Building a Dynasty – First Year Strategy

Posted: 8/22/06 by Jeff Haverlack
Senior Staff Writer

Build Your Dynasty!Unlike keeper and redraft leagues, extra planning and strategy must be put into your initial dynasty draft if you hope to have any degree of success. Simply put, it is the single most important event in your dynasty coaching career, and a misstep here could put in you in the cellar for years to come. Take the time, do the work, reap the rewards.

So where does one start? Those who are migrating from redraft leagues, and rely on similar research, are easy to spot on draft day. These are the coaches who have the likes of Priest Holmes, Tiki Barber and Curtis Martin at, or near, the top of their lists without any regard to age. While players in the twilight of their career can add much needed production, you must have a strategy in place before blurting out their name. That strategy is what we need to discuss.

Long before your draft, you must decide whether you are going to draft with the intention of winning “this year” with established fantasy producers, whether you are going to attempt to build a future dynasty with a foundation of youth, or whether you are going to build a balanced team … perhaps hedging one way or the other. There is no “correct” way to build your team but it is a question, nonetheless, that must be answered long before draft day.

Realize that regardless of your strategy, you are going to be tested multiple times during the draft and it is quite common to abandon the strategy for a round in order to snatch up a value that can't be passed up. What is most important is that you stick to your overall plan or theme and do not abandon it halfway through the draft.

While I mentioned earlier that there is no single “correct” strategy, that is not to say that I don't believe there is a suggested course of action. If I am not willing to go on record (and stand behind) my own suggestions and strategies, then you would have to question your own involvement with DLF. After all, we are a dynasty oriented fantasy football site and you are here to get a leg up on your competition.

Allow other coaches to draft the aging studs of the present while you take a walk with the ghost of fantasy football yet to come. As you have chosen the dynasty format, a single ring in the first year, on the backs of established veterans, serves little purpose … unless you are also fortunate enough to have a significant bench of younger talent waiting in the wings. But trying to accomplish both tasks in a single draft is not often successful. This is not to say that you can only draft players under 25 years of age, but you need to pick your spots. Once you are of the mindset that a ring in year one is not your main goal, the draft becomes much easier and you can use your new found comfort to your advantage.

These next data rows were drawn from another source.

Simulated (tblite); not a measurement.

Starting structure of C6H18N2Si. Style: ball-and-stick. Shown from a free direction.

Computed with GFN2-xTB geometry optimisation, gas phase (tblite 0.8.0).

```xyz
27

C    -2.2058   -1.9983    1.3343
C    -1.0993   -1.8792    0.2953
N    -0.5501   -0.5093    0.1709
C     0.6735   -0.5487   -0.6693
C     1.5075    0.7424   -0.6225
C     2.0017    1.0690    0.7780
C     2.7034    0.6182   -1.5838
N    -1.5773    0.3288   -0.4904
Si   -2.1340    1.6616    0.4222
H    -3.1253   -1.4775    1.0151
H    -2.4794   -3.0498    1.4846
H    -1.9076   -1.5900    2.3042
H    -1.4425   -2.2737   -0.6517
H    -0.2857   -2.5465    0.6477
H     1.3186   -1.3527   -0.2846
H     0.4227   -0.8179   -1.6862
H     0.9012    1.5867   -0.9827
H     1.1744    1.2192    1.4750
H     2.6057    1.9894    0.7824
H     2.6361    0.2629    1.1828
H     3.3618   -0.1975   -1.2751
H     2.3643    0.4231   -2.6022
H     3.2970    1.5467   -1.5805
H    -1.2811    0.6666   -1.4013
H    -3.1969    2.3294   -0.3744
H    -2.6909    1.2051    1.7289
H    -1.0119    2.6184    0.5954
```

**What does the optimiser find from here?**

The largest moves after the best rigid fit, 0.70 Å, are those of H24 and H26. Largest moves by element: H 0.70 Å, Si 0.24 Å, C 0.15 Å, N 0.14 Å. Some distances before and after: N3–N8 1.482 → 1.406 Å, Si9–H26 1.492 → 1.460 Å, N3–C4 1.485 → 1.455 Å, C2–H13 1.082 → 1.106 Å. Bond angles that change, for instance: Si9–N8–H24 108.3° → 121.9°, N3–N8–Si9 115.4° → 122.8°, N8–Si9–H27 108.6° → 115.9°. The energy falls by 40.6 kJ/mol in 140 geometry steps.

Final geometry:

If you find your self picking in the top 4-5 spots, certainly you understand that the first 3 picks will be used on Larry Johnson, L.T. and Shaun Alexander. While I would not begrudge anyone using the #1 pick on L.J., or even L.T., realize that within those first 4-5 selections, only one is likely to be less than 27 years of age, one named Clinton Portis. Other such players as Tiki Barber, Edgerrin James and Lamont Jordan are crowded in the middle as well. They're all followed by the young talent that includes Reggie Bush, Ronnie Brown and Cadillac Williams. The point here is that if you have a top 4-5 selection, you have trade leverage that would allow you to trade down, or out of the first round altogether, in order to pick up extra picks from which you can build a foundation of quality youth. In most cases, I would recommend trading down in the first round and picking up an extra second round selection. If you could, for example, trade out of the #3 spot into the #7 spot and also pick up the #17, you then are still able to acquire one of the top 2 nd year backs, or Reggie Bush, and then follow up the second round with two picks consisting of, possibly Reggie Bush and Laurence Maroney, or perhaps Fitzgerald and Maroney. The choice would be yours at that point.

Note that youth for the sake of youth is not a good strategy and that is where your research time needs to be spent, in identifying quality and productive youth. While you will need to take some chances, make those chances reasonable gambles based on all available information. Running backs with clear lineage to the top of their respective depth charts are what you are looking for. RBs with good size and little physical risk, in good offensive schemes, should receive your focus. Current year products that are immediate intriguing fantasy prospects include Joseph Addai, Laurence Maroney and Reggie Bush. Just slightly below them are young notables such as DeAngelo Williams and LenDale White. I immediately lower the values of RBs when they are not ideally sized, as is the case with both Williams and White. Both have enormous potential, but in the RB world, size most certainly does matter.

To recap, I do suggest an eye towards quality youth when building your dynasty roster from year one. Be prepared to jump on the veteran that receives no love on draft day to support your young squad and you could find that, not only do you have a potential dynasty team in the future, that perhaps you can raise the trophy in year one. But with your expectations and vision clearly beyond year one, there is no disappointment present if you finish in the middle of the pack … thus also nailing down a relatively high pick next year.

The choice clearly is yours and there truly is no ‘correct' plan of action. Regardless of your plan, you will NOT be successful unless you put in the time and effort ahead of your draft. You must realize that you will not be the only one with your plan … but you can be the most prepared. Leverage your draft position to your advantage where you can and put yourself in position to take advantage of the coach (and there is always one or two in every draft) that abandons his/her plan early on due to circumstances that they did not plan for. It is all about timing and seizing the opportunities presented when they occur.

On draft day, you have no friends.

 

[Read the second article in this series]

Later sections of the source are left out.